I fired Unreal up again tonight. It installed with no hitch. I patched it with the v2.26 Final patch. I changed the resolution to 1280x1024, changed the render system from software (remember software rendering for 3D shooters? :P ) to Direct 3D, bumped the graphics to max and I was playing. On Windows XP with the latest drivers and a 6600GT. My frame rate was nearly 200 in the flyby and I can remember desperately tweaking the game trying to squeeze out another frame or two to get it to 20 fps back in 1998.

Anyway, fond memories. I think I’ll go play some more.

Unreal is always installed on my computer. Uneven gameplay, but an amazing atmosphere and a great soundtrack. Based on the intangibles it’s become one of my favorite shooters.

The most striking level design is probably in Sunspire and Bluff Eversmoking, but I am especially fond of Harobed Village, a rather modest level. I like the little Nali village with the church (and the catacombs under the gravestone), as well as the great visual of the Terraniux spacecraft off in the distance as you approach it.

And yeah, Nyleve’s Falls is one of the cardinal moments in gaming, whatever other flaws Unreal 1 had.

Believe you can get the whole thing running under Unreal Tournament if you have both.

I sometimes think the first Unreal game would have made for a better RPG or adventure game because its ambience was amazing, but as a shooter, it left a bit to be desired. But man, I really loved the first few levels and even beyond those, the game still had its moments.

I love the original Unreal while happily admitting to its flaws. I recall waxing nostaglic in a thread posted awhile back here.

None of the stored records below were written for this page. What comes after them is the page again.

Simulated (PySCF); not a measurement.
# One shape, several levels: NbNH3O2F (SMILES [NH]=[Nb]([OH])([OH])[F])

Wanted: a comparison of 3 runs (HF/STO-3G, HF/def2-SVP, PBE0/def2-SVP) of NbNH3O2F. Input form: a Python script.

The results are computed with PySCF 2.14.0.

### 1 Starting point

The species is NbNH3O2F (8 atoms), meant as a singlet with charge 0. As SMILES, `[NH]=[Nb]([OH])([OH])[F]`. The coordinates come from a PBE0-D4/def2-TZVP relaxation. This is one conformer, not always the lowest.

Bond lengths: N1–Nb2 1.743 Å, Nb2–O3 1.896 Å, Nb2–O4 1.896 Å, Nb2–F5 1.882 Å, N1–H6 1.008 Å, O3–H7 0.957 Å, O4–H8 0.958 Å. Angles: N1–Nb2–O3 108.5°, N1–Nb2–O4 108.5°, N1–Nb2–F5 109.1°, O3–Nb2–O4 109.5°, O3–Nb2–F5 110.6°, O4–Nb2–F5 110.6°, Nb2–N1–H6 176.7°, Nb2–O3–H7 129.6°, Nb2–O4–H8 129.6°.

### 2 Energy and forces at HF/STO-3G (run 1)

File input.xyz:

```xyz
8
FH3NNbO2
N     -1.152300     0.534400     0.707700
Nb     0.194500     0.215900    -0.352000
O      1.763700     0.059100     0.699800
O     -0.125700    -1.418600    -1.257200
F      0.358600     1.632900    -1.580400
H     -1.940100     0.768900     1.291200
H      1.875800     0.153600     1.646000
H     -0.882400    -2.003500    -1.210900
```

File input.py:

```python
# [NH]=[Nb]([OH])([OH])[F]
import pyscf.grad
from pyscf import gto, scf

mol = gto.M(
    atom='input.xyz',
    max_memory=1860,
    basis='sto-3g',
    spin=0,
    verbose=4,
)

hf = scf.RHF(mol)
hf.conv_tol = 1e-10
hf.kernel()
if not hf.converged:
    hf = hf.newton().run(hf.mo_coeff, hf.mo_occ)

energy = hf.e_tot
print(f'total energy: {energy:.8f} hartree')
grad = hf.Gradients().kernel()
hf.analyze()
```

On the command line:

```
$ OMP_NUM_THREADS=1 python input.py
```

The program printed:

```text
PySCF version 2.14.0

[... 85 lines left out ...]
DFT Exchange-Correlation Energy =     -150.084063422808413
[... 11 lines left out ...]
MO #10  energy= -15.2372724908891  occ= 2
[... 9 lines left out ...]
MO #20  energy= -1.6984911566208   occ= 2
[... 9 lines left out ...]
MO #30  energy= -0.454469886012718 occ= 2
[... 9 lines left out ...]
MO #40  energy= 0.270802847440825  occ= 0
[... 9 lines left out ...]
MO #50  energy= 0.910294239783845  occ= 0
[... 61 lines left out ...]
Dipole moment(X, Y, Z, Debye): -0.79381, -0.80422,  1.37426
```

While the game overall suffered from something you rarely see today - too much content - it was still a lot of fun to play through. Looking back, I think it’s the cumulative effect of the details that hooked me - the wildlife in the outdoor levels, the unconventional weapons (that most people didn’t seem to like), the sheer grandeur of many places, like the aforementioned Bluff Eversmoking.

I’d like to see Epic do a true sequel to Unreal. While Unreal 2 wasn’t an awful game (I thought it was a fairly standard shooter with some nice touches), it had only a tenuous connection to the first game.

I agree with Shadari that the game perhaps would have worked better as an RPG or adventure. Certainly in terms of straight-up action it didn’t compare favorably to its contemporaries, like Quake 2 (released about six months earlier) but if I was going to install any shooter from that era, it would be the first.

The thing that has always stuck with me about Unreal 1 is the first time you walk out of crashed space ship and see this huge (or so it seemed at the time) open outdoor area. It was amazing to see something so different from what I was used to in the Quake games. I was amazed that it was even capable. And then I saw the waterfall and the water effects. It was amazing.
Maybe I should give it a quick re-install…

I remember liking it in the beginning, but being fatigued by the end.

Oddly enough I ended up pitching an expansion pack for the game to the Unreal guys. It was going to be the main character heading home, then getting caught in a sargasso in space where three different races had become trapped and were in a perpetual state of war. The hitch was that each side used the bodies of the enemy races as power sources for their weapons.

They liked the idea, but we were trying to start up a dev studio, and I don’t think our numbers were good.

Unreal was one of the few shooters that were simply too long. Besides, the silly Skaarj jump-dance to avoid being hit was just plain annoying. Good intro and beautiful environments, though…

Past the first level and the amazing graphics, this game was the bore.

I’ve started this game at least 3 times, and never been able to sustain my interest long enough to finish it. It’s still installed, and surprisingly, people are still playing it online.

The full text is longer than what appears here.